Von Tran, director of the Planning and Development Department, told a City Council budget workshop that his department’s proposed fiscal year 2026 budget is smaller after a departmentwide restructuring aimed at speeding permit reviews and reducing costs.
Tran said the department is proposing $16.9 million in expenditures for FY26, a decrease of roughly $452,000 (about 3%) across all funds. He told council members the department eliminated five long-vacant positions as part of an initiative that reduced about $439,000 in budgeted personnel costs and that five of nine eligible employees accepted a voluntary municipal retirement payout that produced about $715,000 in “value reduction” reflected in the proposed budget. Tran also said the department discontinued use of contract employees at the Houston Permitting Center, saving more than $30,000 per month.
Why it matters: The planning department handles permits, plat and site-plan reviews, historic-preservation permits and GIS services that feed emergency response and other city operations. Changes to staffing, performance measures and technology affect development timelines, neighborhood protections and how the city targets infrastructure and safety investments.

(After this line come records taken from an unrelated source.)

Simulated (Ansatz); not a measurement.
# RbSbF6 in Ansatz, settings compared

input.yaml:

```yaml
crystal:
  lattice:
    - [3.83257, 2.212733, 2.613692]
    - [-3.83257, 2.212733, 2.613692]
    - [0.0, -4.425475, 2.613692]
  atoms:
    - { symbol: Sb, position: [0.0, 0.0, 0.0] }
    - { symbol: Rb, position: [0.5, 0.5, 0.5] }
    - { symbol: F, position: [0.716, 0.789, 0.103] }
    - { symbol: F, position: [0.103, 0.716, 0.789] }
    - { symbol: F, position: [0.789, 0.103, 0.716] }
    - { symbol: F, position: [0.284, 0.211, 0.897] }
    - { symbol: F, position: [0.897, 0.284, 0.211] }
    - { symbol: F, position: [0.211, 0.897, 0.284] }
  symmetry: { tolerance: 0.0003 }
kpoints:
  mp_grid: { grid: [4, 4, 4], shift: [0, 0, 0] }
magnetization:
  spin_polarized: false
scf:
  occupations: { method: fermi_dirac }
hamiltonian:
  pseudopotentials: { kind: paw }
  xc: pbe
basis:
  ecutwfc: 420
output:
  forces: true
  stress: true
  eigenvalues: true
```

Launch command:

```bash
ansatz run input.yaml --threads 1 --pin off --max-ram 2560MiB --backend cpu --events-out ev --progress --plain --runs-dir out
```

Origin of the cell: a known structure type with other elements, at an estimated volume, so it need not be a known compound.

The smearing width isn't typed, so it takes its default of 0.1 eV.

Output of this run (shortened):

Tran described a measurable improvement in plan-review performance since he became director last July. He said commercial plan reviews that met a 13-day target rose from 29% in July to 99% by October, and residential plan reviews meeting a 10-day target improved from 12% to 80%. “Currently, we are meeting our goals and working on shortening the review days even further down to 7 days,” Tran said.
The presentation broke the department’s budget into three broad priorities that align with mayoral initiatives: government that works (about $3 million, 17% of the department budget), quality of life (about $2.5 million, 15%) and infrastructure (about $11.5 million, 68%). Fund-specific details in the presentation included a proposed 1% increase in general-fund spending (about $41,000), a 2% decrease in special-revenue fund spending (about $249,000) and a 14% decline in the central-services revolving fund (about $244,000) largely tied to the savings measures described by Tran. The department expects about $11 million in revenue next fiscal year, primarily from development fees, and overall projects a $166,000 (2%) revenue increase across all funds.
Tran said the department began reorganizing immediately after his appointment, shifting roles, reducing management layers from five to four and raising the average managerial span of control from three to six. He also said the department will add a technical, non-managerial career track for planners and GIS analysts so staff can advance without taking managerial roles.
Council members asked about performance metrics, projection methods and public-facing reporting. Council Member Mary Anne Huffman pressed whether certain performance targets (including neighborhood-oriented ordinance reviews) were being folded into other measures; Tran said those items are often initiated by neighborhoods and therefore harder to predict but that the department will continue refining KPIs. Several council members, including Huffman and others, urged that new performance metrics be clear enough for the public to track first-review times, total processing time and outcomes.
Tran said the GIS division manages the city’s official address database used by emergency responders and that the department will continue to invest in accurate GIS data. He emphasized the department’s role in preparing mapping and demographic data used across city departments.
The presentation concluded with a short question-and-answer period about program-level performance measures, anticipated workload and coordination with Public Works and regional partners on transportation priorities. No formal votes or ordinance actions were taken during the session.
Ending: Tran said he expects continued efficiency gains and the possibility of further savings, and he invited council members to follow up with specific metric requests; the department will present updated KPIs to the finance director and council during the quarterly budget meetings.